Count I incorporates 24 treaties and 36 Acts of Congress concerning the Nation’s Trust Fund. See Compl., ¶¶ 18–47, 49–87, 131. Additionally, Count I gives several examples of federal law—including one Presidential Proclamation and three Acts of Congress—that allegedly impose fiduciary obligations on the Government. See id., ¶¶ 135–36. Specifically, the Nation references Acts that govern the Nation’s interests in saline deposits, see id. ¶¶ 53, 135 (citing Act of Aug. 7, 1882, 22 Stat. 349), mineral rights, see id., ¶¶ 102 n.4, 136 (citing Act of June 28, 1898, 30 Stat. 495), timber rights, see id., ¶ 136 (citing Act of June 6, 1900, 31 Stat. 66), and various other monetary and property interests, see id., ¶¶ 70, 136 (citing 1906 Act for the Five Tribes, 34 Stat. 137 (Apr. 26, 1906)). The Nation then points to additional “regulations permitting the leasing of land, oil, gas, town lots, and buildings.” Id., ¶ 136. The Nation thus alleges that the Government is bound by fiduciary obligations as it “acted as a trustee pursuant to specific federal statutes mandating action benefiting the Nation.” Id. (emphasis added).

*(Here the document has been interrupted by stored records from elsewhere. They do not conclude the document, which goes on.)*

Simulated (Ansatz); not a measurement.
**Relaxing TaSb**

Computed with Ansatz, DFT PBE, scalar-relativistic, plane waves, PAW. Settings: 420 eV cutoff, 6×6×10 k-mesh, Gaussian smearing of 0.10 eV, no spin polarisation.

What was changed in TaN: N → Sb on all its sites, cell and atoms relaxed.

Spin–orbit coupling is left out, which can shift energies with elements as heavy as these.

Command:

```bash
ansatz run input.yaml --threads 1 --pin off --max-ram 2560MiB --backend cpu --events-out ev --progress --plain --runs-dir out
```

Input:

Furthermore, the Nation alleges that some of these authorities create an explicit duty to account for the Nation’s Trust Funds independent of the duties later expounded by the 1994 Act. See id., ¶ 101. For example, the Nation alleges that “[i]n the Treaty of Washington ... the United States agreed to account for the monies from the New Echota Treaty that the United States mishandled.” Id., ¶ 101(A) (citing 9 Stat. 871 (Aug. 6, 1846)). And “[t]he Act of Aug. 24, 1912 ... required [the Government] to account for the Nation’s money, among other things, and prohibited the expenditure of ‘tribal funds’ except in certain limited instances.” Id., ¶ 101(G) (citing 37 Stat. 518).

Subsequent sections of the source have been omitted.